A little bit more about me…


Here  I will attempt to introduce myself  to you as candidly as possible. I’ve left out all the failures, which are just the stepping stones to success ( someone said).

I’ve been in France since 1984!! So yes…… yonks.!

I was born in colonial East Africa (Uganda and spent my childhood in Kenya). Moved to Cornwall UK to finish my schooling and then spent a few years in London studying.
Returned to Kenya for a couple of years and travelled a while, to get it out of my system and truly realise that I’m happiest in Europe.
I have 5 children , the eldest 34 yrs and the youngest 15 yrs old. Three boys and two girls . Two of them are now in the UK and three are all here in the Bordeaux region. (I gave birth to three of them  and  the other two are  step children who I love very much!)
I also have four grandchildren .

My main interests are personal development and compassion. gardening, gentle sport, modern literature , meditation and discussing ideas. (very chatty)
I love TED talks, stand up comedy, debates on atheism, deism and philosophy ( Christopher Hitchens, Sam Harris  style) and good quality art of any kind.
I’m not interested in reality TV, politics and world affaires.
My husband is exactly the opposite.
He’s a newsolic ! ( so I stay relatively abreast through osmosis). He loves his TV shows and is generally quiet and quite shy, unless singing on stage paradoxically.

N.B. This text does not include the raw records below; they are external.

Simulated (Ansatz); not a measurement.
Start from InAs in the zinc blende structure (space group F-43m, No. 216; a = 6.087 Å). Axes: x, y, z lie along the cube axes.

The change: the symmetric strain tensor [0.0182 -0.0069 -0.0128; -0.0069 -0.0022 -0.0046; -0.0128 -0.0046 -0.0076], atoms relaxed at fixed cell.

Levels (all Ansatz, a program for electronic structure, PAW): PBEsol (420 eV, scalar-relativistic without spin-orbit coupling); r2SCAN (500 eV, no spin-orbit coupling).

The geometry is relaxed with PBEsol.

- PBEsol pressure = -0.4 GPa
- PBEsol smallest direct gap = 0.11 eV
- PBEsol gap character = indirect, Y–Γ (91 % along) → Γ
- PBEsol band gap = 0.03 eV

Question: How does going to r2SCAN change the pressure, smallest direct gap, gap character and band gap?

Amonst other things I’ve spent many, many years teaching English both for the Education Nationale and in the Private school system in France and my husband is  a full time musician and well known in the area.

I too have always been involved in the performing arts in some shape or form and I studied classical piano during my youth.
A good 12 years ago George (my husband) and I wrote some songs and a stage show for early language learning www.singalangue.com .
After jumping through endless burocratic loops our “singalangue” project was endorsed by the “Conseillers Pedagogique de l’Education Nationale” and is recommended as a valuable teaching aid in primary schools. We’ve been doing our show around the country for years now. So we are both “Intermittents des Spectacles”

We live in a lovely village on the canal lateral called Meilhan sur Garonne where I was elected (somehow) “Conseillere Municipale” in 2008 .
Needless to say I’ve been in charge of “Entertainment” in the village for the past 7 years .

This brings me to my present  job as a wedding celebrant.
Many years ago I was asked by a friend of mine who owns a chateau near St. Emilion to perform a bi-lingual ceremony for her.
I had never considered this job before although my husband provides the music for 50 to 60 weddings a year!

She insisted I’d be perfect for the job as I’m  used to public speaking and  performing ;  I’m bi-lingual, and most importantly  I’m  “into all that spiritual stuff” as she put it.
I agreed , largely because she said she would pay me, …….and I absolutely loved it!                           I had a “non-religious experience”.

I felt like my whole life had prepared me for this.

I feverishly did  some anthropological research about rites of passage and humanist values and I  trained with the referenced humanist group of celebrants in France for a year, with whom I did 35 wedding ceremonies and  then set up on my own with a website. www.englishcelebrantinfrance.com

I have now developed my own  style  which is constantly evolving  . I learn something new  from every couple and I think my ceremonies are  meaningful and joyful without losing solemnity.

Many people see it as a cheesy moment in peoples’ lives and weddings all seem to be filled with “hoo ha” but I see it as  a privileged moment I  share with a couple who are expressing their love for each other publicly and sincerely. Does one ever have another opportunity to publicly  express, in such an unabashed way one’s love for our partner?

Our world of smart tongued journalism,  trendy mockery , slick design and focus on the  world’s negative drama all leaves the subject of “Love” hidden in a private area we all seem to be embarrassed about . So making  the most of this opportunity to say I LOVE YOU is actually very powerful.Even the most successful,  trendy couples get a huge applause from their bantering , joke telling , guests when they finally “kiss” at the end of the ceremony.

I was asked about 4 years ago to organize a ceremony for a friend’s funeral and a few weeks later my family asked me to do the eulogy for my own father’s funeral.

I’ve since done quite a number of  funeral ceremonies for ex-pats here in France . In a way I enjoy doing this job even more than the weddings. It is the same kind of work, strangely. It’s much harder to perform , of course and it’s very delicate speaking to bereaved members of someone’s family and friends , but it is an honour and I’m always profoundly grateful for the experience.